"The Purloined Letter" is not as intriguing as Poe's other detective story, "The Murders in the Rue Morgue." The problem with the story about the stolen letter is that it requires a great deal of exposition at the beginning and then a great deal of explanation at the end. After Dupin turns the letter over to the Prefect and collects the reward, there are, in my edition, nearly eight pages in which Dupin is explaining how he deduced the manner in which Minister D- had managed to conceal the letter in plain sight and how he got it back from him.
This sort of "post mortem" explanation is common in mystery stories even today, but it is not dramatic and is customarily gotten over with as quickly as possible. One mystery writer quoted a mystery magazine editor as saying, "No explanation without heat!" What that meant was that when it became necessary to explain the solution to the mystery, the bad guy ought to be pointing a gun at the detective, or holding the detective's girlfriend in front of him and threatening to cut her throat, or even waving a hand grenade and threatening to blow up the building. These hackneyed devices and many others were invented in an attempt to keep the story dramatic while someone is giving a long lecture about how he solved the crime.

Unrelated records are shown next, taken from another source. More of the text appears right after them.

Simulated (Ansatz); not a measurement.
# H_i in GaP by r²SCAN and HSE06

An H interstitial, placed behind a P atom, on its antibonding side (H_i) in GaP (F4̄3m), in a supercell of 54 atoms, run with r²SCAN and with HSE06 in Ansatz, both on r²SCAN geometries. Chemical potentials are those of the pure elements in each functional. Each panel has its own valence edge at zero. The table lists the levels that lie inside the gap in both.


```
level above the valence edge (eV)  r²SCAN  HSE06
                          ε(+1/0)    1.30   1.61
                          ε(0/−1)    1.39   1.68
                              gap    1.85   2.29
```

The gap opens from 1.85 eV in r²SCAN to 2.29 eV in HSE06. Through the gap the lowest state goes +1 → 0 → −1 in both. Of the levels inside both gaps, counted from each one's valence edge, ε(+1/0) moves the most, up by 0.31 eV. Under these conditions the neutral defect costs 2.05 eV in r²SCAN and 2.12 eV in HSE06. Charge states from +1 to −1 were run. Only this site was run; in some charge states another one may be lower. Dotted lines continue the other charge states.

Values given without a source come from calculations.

In many of Agatha Christie's novels about Hercule Poirot, the fabulously successful English author typically has the detective explain his deductions and actions but hold back the identity of the killer until he had completely finished with the obligatory lecture on his solution. The reader is kept in suspense waiting for the revelation of the murderer's identity (usually the character least suspected).
Poe didn't write any more Dupin stories after "The Purloined Letter." He may have felt dissatisfied with that story but did not want to write pure thrillers in which the emphasis was more on character and action than on the ratiocination which he loved so dearly.